Friday, August 17, 2007

Labelling

Yesterday I spent some time revamping the way labels are shown on entities. Currently they aren't shown at all, unless the entity speaks. Then a little "talk bubble" widget is shown. If the entity has some suggested responses, they will appear as clickable buttons. But after a while the widget will fade and disappear. This makes for very bad usability, since it's not possible to easily see the names of any near npc or other players without clicking on them. And it's of course not the way that all other virtual worlds does it.
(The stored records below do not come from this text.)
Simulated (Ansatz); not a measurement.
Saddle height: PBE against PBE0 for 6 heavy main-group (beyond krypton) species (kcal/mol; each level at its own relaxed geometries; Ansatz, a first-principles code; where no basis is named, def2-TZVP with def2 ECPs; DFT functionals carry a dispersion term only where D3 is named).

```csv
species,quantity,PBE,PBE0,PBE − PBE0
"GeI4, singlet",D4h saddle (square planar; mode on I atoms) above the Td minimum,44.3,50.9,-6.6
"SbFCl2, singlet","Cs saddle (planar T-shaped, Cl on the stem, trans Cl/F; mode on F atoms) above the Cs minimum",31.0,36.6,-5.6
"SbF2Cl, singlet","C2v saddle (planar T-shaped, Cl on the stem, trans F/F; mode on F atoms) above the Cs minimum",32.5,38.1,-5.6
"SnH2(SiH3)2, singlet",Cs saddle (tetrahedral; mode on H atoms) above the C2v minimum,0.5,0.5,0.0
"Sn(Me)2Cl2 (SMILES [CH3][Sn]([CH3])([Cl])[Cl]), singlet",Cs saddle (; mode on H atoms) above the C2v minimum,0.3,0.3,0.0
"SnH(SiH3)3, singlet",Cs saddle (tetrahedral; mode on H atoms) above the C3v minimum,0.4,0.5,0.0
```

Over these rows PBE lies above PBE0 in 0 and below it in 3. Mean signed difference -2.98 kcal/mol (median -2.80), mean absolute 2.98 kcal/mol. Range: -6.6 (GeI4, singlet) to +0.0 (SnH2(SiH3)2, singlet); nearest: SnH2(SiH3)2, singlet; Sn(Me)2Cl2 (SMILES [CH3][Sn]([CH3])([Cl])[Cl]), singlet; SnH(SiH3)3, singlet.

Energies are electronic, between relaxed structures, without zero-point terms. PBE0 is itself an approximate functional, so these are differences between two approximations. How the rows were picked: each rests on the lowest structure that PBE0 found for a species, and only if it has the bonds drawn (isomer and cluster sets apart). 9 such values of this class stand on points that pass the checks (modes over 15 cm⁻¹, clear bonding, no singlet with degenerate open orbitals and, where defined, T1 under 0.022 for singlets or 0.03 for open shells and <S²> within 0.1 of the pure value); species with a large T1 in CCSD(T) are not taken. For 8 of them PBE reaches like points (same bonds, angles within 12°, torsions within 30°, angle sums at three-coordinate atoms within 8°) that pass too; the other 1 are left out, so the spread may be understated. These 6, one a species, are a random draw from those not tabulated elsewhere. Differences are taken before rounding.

The plans is therefore to provide a better mechanism for displaying labels on certain entities. I've added a blueprint for this to the Launchpad. The first step is to refactor the quite inefficient way of showing the labels that are currently in use. Instead of creating new CEGUI widgets every time a new label should be shown, and then deleting them afterwards we'll keep a pool of reusable widgets. And instead of doing a lookup of the active widgets every frame we'll use listeners that we attach to the entities and the models to actively listen for events that tell us directly whether to show or hide the labels. Currently it's all still in C++, but the plan is to somehow separate the actual widget creation and rendering into Lua scripts, while keeping the heavy book keeping code to C++. This should also let us mark those avatars that are currently possessed by a human players. There's already an attribute ("external") which marks these, though it's not used. By providing a marking it should be much easier to interact in the world. Currently you often start out in a world with 20+ inactive avatars, with no way to discern which ones are actual human beings (granted, one of the design goals of the AI is that the npc's should behave like humans, but we're not there yet).
So far I've gotten to the stage were a new labelling backend system is fully functional and in use. The next step would be to extend the Model format with information on what entity types to show labels for. Or perhaps it would be better to put that information in the ModelMapping format as an Action? Hmm...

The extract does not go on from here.